Founding engineers, not deck consultants


Builders Who Embed, Not Experts Who Advise

Founding engineers, not deck consultants. That's the new consulting paradigm.

The old consulting model: experts produce analysis and recommendations. Deliverables are documents. Implementation is a separate engagement (if it happens at all). Value is measured in insight quality.

This model sells the new with the old paradigm. It treats AI as another topic to analyze rather than a capability to deploy.

The Old Model

Aspect Traditional Consulting
Output Decks, reports, recommendations
Relationship Expert → client
Value metric Insight quality
Implementation "That's a separate engagement"
Knowledge transfer Documents, presentations
Economic model Time & materials
Success looks like Client says "great analysis"

The New Model

Aspect Capability Consulting
Output Tools, infrastructure, encoded taste
Relationship Founding engineer → co-builder
Value metric Capability installed
Implementation IS the engagement
Knowledge transfer Working systems, methodology
Economic model Outcome-aligned
Success looks like Client doesn't need us anymore

What "Founding Engineer" Means

We're more like temporary co-founders than consultants:

  • We write code (or the AI equivalent)
  • We make product decisions (not just recommend them)
  • We're accountable to outcomes (not deliverables)
  • We're temporary-permanent (long enough to matter, not forever)

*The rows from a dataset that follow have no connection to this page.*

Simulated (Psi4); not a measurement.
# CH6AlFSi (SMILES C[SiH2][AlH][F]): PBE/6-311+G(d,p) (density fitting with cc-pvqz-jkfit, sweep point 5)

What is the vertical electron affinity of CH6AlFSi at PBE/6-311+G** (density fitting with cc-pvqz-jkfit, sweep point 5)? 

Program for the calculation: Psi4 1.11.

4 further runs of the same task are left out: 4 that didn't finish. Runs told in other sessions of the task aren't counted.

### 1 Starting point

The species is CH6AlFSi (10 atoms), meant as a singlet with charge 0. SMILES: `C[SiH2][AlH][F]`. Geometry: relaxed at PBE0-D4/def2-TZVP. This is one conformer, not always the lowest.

This is different from T&M bodies. Different from strategy consulting. Closer to venture studio or EIR—but for capability, not company building.

Why the Shift Happened

AI changed the economics:

  1. Building is cheap → The constraint isn't "can we build" but "do we know what to build"
  2. Tools compound → Building our own tools makes us faster with each engagement
  3. Taste is the moat → Generic AI is commodity; configured AI is differentiation
  4. Implementation IS insight → You learn what works by building, not analyzing

When This Works Well

This model works best when there's appetite to build, not just analyze. Teams that want to ship something and learn from it. Organizations willing to make decisions without exhaustive consensus.

It's not the right fit for every situation. Sometimes you need comprehensive analysis first. Sometimes the constraint is stakeholder alignment, not capability. That's fine—different situations call for different approaches.

Implication

The shift is from "experts who advise" to "builders who embed." The value isn't in the recommendation—it's in the working system you have when we're done.